- Starring
- Joaquin Phoenix, Vanessa Kirby, Ludvine Sagnier
- Director
- Ridley Scott
- Rating
- R
- Genre
- Biography, Drama, War
- Release date
- November 22, 2023
Overall Score
Rating Overview
Rating Summary
It’s challenging to provide a definitive ranking of conquerors based on the number of peoples conquered, as the concept of “conquered peoples” can be interpreted in various ways, and historical records may not always provide accurate or comparable data. However, a handful have indelibly carved their names in the annals of history as men for whom boundaries were obstacles to be broken. Genghis Khan and Alexander the Great subsumed vast territories of the known world during their reigns, and their names have become synonymous with greatness. Though neither Napoleon nor his empire quite reached the same breadth as those others, those others did not have canons with which to contend.
Napoleon
By the age of 45, Napoleon had conquered 40%-60% of Europe, with much of the rest of the continent having treaties with France that granted it significant wealth and influence. Yet, most Westerners know little more about Monsieur Bonaparte than he tucked his hand in his shirt for a portrait and he was short (he wasn’t – by the standards of the time, he was of average height)
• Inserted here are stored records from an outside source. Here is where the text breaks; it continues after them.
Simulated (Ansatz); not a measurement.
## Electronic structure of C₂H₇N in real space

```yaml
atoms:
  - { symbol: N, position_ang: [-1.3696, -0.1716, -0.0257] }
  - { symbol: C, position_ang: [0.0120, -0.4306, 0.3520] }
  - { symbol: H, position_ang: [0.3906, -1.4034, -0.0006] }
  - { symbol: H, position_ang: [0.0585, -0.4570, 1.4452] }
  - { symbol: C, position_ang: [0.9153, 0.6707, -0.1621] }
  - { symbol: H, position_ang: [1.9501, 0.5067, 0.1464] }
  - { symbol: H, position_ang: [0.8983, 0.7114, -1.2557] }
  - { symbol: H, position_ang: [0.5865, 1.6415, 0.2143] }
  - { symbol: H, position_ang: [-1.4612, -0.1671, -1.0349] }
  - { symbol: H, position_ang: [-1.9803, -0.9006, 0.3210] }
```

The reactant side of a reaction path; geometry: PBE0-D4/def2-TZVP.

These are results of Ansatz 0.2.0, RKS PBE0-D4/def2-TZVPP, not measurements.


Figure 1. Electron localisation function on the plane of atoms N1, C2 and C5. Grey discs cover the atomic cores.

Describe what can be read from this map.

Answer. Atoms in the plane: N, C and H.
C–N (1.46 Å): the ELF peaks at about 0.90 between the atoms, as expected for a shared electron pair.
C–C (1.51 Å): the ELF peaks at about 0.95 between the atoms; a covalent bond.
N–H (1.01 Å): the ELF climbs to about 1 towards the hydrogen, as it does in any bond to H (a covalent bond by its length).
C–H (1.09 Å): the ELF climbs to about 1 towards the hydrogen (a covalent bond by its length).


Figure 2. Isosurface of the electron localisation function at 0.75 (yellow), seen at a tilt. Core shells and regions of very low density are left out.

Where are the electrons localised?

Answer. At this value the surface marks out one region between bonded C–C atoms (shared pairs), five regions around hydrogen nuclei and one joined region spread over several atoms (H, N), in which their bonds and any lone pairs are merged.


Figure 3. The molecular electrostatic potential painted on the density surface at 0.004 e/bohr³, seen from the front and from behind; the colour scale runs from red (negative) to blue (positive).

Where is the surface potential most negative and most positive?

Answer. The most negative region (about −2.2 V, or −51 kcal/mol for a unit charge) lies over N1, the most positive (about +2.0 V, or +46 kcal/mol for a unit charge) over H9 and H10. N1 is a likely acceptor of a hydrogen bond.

Starring Joaquin Phoenix as the titular emperor, Napoleon tells the story of his rise and fall, beginning with the battle that earned him his General stripes to his ultimate defeat and exile (spoiler alert – of course, it happened over 200 years ago, so not knowing is a bit on you). In a film about an ambitious and charismatic world-conquering leader with a well-documented ego the size of his empire and a cutting wit to match, it seems more than reasonable that a 2.5-hour epic about his exploits would make for a riveting film.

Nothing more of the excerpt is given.